Tumult Core Privacy Guarantee#
The privacy guarantee of a Core Measurement
, \(\mathcal{M}\) is
the following. Let \(r\) denote the privacy relation of \(\mathcal{M}\),
\(I\) denote the input domain, and \(d\) denote the input metric, and
let \(D\) denote the output measure. Then, for any pair of elements
\(x, y \in I\) and for all distances \(\alpha\)
such that \(d(x,y) \le \alpha\), \(r(\alpha, \beta) = True\) implies
\(D(\mathcal{M}(x), \mathcal{M}(y)) \le \beta\).
This privacy guarantee generalizes \(\epsilon\)-differential privacy, and we
can get the standard \(\epsilon\)-differential privacy guarantee for
specific settings of the parameters. Suppose the input metric is
SymmetricDifference
and the output measure is defined as
\(D(X, Y) = \epsilon\) if \(D_{\infty}(X \| Y) = \epsilon\) (in Core,
this is when output measure of the Measurement
is PureDP
).
Then, \(r(1, \epsilon) = True\) implies that the mechanism satisfies
\(\epsilon\)-differential privacy.
The rest of this section discusses qualifications to the privacy guarantee with respect to side channel information. In addition, see Known Vulnerabilities for vulnerabilities in Tumult Core that may affect the privacy guarantee.
Pseudo-side channel information#
The privacy guarantee in the previous section applies to the abstract outputs of the mechanism. That is, the output of \(\mathcal{M}\) may be a list of numbers, or a multiset of records. However, the implementations in Tumult Core are python objects that may contain additional information that could leak private data. An example of pseudo-side channel information is the ordering of records in Spark DataFrame, which is meant to represent an unordered multiset of records.
We call pseudo-side channel information distinguishing if it can be used to learn about the private input. In Tumult Core, protecting against leakage of distinguishing pseudo-side channel information is not part of the privacy guarantee. However, we make a best-effort attempt to make sure that all pseudo-side channel information released by measurements is not distinguishing.

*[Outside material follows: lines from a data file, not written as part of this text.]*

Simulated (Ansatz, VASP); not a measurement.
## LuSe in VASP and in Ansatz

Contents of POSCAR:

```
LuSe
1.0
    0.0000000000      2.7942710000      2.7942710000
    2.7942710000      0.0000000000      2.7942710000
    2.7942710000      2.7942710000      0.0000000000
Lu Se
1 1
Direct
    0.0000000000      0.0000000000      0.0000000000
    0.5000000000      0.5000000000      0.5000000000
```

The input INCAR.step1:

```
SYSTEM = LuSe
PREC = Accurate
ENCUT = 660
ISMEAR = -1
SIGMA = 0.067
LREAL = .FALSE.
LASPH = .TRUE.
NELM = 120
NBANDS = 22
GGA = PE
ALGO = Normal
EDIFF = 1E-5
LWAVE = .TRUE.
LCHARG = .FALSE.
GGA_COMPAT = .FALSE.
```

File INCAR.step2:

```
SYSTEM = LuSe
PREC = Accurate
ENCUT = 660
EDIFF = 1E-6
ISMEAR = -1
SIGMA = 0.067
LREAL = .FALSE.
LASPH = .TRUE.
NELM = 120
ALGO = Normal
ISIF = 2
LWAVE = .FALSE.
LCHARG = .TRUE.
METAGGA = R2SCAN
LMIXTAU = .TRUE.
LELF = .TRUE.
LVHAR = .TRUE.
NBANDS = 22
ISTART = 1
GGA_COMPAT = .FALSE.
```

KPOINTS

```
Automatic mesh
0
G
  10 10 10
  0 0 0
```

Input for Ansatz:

Specific protections against pseudo-side channel leakage#
For Spark DataFrame outputs, we perform the following mitigations against leaking distinguishing pseudo-side channel information.
Materialize the DataFrame: Spark DataFrames are computed lazily, and Spark DataFrame with random noise will compute a new sample of the noise each time an action is performed (e.g. printing the DataFrame). To prevent this, we eagerly compute the DataFrame and save it.
Repartition the DataFrame: Spark DataFrames are partitioned, and the number and content of these partitions are potentially distinguishing pseudo-side channel information. To prevent this, we randomly repartition the output DataFrame.
Sorting each partition: The records in a Spark DataFrame have an order, but our privacy guarantee is on the unordered multiset of records that this DataFrame represents. To prevent the ordering from leaking private data, after repartitioning the DataFrame as described above, we sort each partition.
Postprocessing udfs and pseudo-side channel information#
Some parts of the Tumult Core code accept user code when constructing
pre/postprocessing functions (PostProcess
,
NonInteractivePostProcess
, DecorateQueryable
). For these
measurements, our privacy guarantee relies on the assumption that these
functions do not use distinguishing pseudo-side channel information. Tumult Core
makes a best effort attempt to make sure all pseudo-side channel information is
not distinguishing, see Specific protections against pseudo-side channel leakage for details.
More formally, our privacy guarantee is based on the assumption that these functions are well defined on the abstract domains. Let \(f\) be the function. Let \(A\) be abstract input domain of \(f\). That is, \(A\) contains the abstract elements represented by objects passed to the implementation of \(f\). (in the case of a Spark DataFrame, these elements are unordered multisets of records). Likewise, let \(B\) be the abstract output domain of f. Then for any \(x,y \in A\) such that \(x = y\), it must be the case that \(f(x) = f(y)\).
Suppose, for example, that Tumult core did not protect against information leakage via the ordering of the records in the Spark DataFrame, and the ordering revealed something about the private data. Then for some record \(r\), consider a postprocessing function on a Spark DataFrame that outputs 1 if the first record of the DataFrame is \(r\), and 0 otherwise. Such a function would break the Tumult Core privacy guarantee, because it uses distinguishing pseudo-side channel information. This function is also not well defined on the abstract input domain. There exist two DataFrames \(D,D'\) that represent the same multiset of records (and are therefore equal in the abstract domain), but \(f(D) \ne f(D')\) because \(r\) is the first record of \(D\) but not \(D'\). This is example is hypothetical since Tumult Core does protect against information leakage via the ordering.
Side channel information#
Side channel information includes any information that can be learned from running a measurement that is not explicitly part of the output of the measurement. Examples include the amount of time it takes for a measurement to run, or the amount of memory consumed when running the measurement. Note that the amount of time the measurement takes to run could be measured indirectly by the user: if user code adds timestamped entries to a logfile at different points in the measurement, the resulting logfile could leak private data and this is not protected by the Tumult Core guarantee.
The privacy guarantee of Core Measurements applies only to the explicit output, it does not extend to any side channel information. Additionally, Tumult Core makes no attempt to make side channel information non-distinguishing.